There is a nip in the London air and with it an increased sense of gloom. The unemployment figure in the United Kingdom is now 2.62 million and over one million youth (16-24 years) are out of job. Despite the personal tragedy of the jobless people, politicking continues. David Cameron and his team blame the Eurozone crisis for the plight in Britain, while Labour leader Ed Miliband terms the path followed by the government as flawed. Whatever the reason, there is no denying that millions of Britons are facing a tough time and the policymakers have no clue to get over the crisis.
When I first arrived in Britain over 12 years ago, those were the bright days of neoliberalism. The Thatcher days of high inflation and unemployment were gone. The benefits of free trade and globalisation were reaching fruition. Britain was getting things cheap from all around the world. Walking along any London street you would bump into an Indian techie, who was in town to meet the ever increasing technological demand of London, the financial capital of the world.
Under the eyes of New Labour, the business districts of London thrived but the signs of decadence in the manufacturing heartland of Britain were overlooked. As factories closed one after another in the Midlands, the then Chancellor of the Exchequer Gordon Brown carried out road shows in The City, encouraging speculation. Risk averse were considered to be outdated and trade was the mantra as manufacturing was left with the dusty world of the developing countries.

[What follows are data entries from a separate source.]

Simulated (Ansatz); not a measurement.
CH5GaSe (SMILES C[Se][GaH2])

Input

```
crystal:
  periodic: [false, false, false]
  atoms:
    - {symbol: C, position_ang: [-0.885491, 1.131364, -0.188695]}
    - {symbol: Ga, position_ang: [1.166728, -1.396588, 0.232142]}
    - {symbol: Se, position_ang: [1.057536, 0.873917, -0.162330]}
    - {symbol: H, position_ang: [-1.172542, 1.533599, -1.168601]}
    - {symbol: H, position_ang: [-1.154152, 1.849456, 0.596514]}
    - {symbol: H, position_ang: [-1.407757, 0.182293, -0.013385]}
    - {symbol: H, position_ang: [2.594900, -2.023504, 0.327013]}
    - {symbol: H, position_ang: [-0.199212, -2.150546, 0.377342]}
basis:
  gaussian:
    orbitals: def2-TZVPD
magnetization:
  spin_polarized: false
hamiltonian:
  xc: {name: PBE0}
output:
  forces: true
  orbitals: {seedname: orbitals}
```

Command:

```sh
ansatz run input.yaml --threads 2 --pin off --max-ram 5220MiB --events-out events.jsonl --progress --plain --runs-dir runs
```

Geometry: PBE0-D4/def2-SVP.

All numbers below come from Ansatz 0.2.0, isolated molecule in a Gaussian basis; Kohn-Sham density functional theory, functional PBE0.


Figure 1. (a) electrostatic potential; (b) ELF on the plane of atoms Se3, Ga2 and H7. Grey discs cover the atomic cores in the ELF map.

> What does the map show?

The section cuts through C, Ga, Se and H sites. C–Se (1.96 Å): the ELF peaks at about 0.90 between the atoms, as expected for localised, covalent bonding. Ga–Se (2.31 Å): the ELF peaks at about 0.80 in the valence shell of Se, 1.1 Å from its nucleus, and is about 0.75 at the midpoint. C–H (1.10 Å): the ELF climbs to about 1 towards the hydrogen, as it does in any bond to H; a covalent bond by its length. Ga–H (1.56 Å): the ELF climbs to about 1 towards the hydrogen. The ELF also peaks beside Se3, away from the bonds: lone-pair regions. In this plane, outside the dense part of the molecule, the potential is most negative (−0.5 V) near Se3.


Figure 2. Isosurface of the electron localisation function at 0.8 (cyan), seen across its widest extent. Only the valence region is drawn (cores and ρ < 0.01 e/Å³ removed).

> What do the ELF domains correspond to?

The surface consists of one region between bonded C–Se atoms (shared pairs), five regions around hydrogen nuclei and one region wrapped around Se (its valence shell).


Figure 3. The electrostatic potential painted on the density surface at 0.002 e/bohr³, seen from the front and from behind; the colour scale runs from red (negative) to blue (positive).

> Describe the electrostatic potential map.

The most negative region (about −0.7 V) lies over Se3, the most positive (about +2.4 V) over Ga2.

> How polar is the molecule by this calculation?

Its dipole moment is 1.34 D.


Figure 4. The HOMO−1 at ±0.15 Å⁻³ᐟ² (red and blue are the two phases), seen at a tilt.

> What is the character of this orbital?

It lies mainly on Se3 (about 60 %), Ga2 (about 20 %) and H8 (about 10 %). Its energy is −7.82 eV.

There was a sense of global merrymaking then. Indian software companies rejoiced as their business increased manifold, the manufacturers of garments in countries like Bangladesh plunged into new ventures as Primark provided cheap shirts in British high streets, The values of western modernity were muted for profits as the garment worker in a dingy room in Bangladesh sweated all day in exploitation to deliver the fruits of neoliberalism.
We were all happy then. Money was in the air. The parents and relations of people working abroad were exposed to foreign trips, western lifestyle and gadgets. Foreign cosmetics and gifts were presented to friends and relations at a much cheaper price than what was available back home. That was the day when capitalism was blooming at its best. It was spring time of financialisation. Much of the world overlooked manufacturing with the hope that financialisation would take care of all the global demands. Urbanisation was the order of the day, as if we can do without villages.
"The days of boom and the bust are over", remarked an arrogant Gordon Brown as if a new form of capitalism had unfolded. But the good days were soon to be over.
The global economy could still survive the bust of the dotcom bubble but the sub-prime mortgage was too big a burden for the American banks. The instrument which was used to justify the validity of neoliberalism, to show that even the Spanish Americans and Afro Caribbean, who are at the lower strata of the economic ladder in the US, had a stake in the system, collapsed like a pack of cards. Financial waste, as bad assets were termed, spread like wild fire and the mighty western world stood powerless.
We are yet to get over the crisis. Look at what is happening in Spain, Greece, Italy and the worst of all in Britain. People have been jobless for years; fresh graduates are languishing out of jobs after spending a fortune in higher education. The social fabric is cracking leading to economic consequences like the riots witnessed during the summer. Yet there is no solution in sight.
John Maynard Keynes provided the solution to the Great Depression of the 1930s. Could he provide an answer to the economic mess this time round and still be alive in the long run? Peter Clarke claims "Yes" but there are doubts about the Keynsian prescription of spending out of the crisis. Merely creating effective demand is not good enough. The cheap Chinese products are there to capitalise. China already pays for the huge budget deficits in the US and now there is call for them to bail out the crisis ridden Europe. Adam Smith has finally settled in Beijing but only after watching his economic doctrine of laissez faire crumble back home.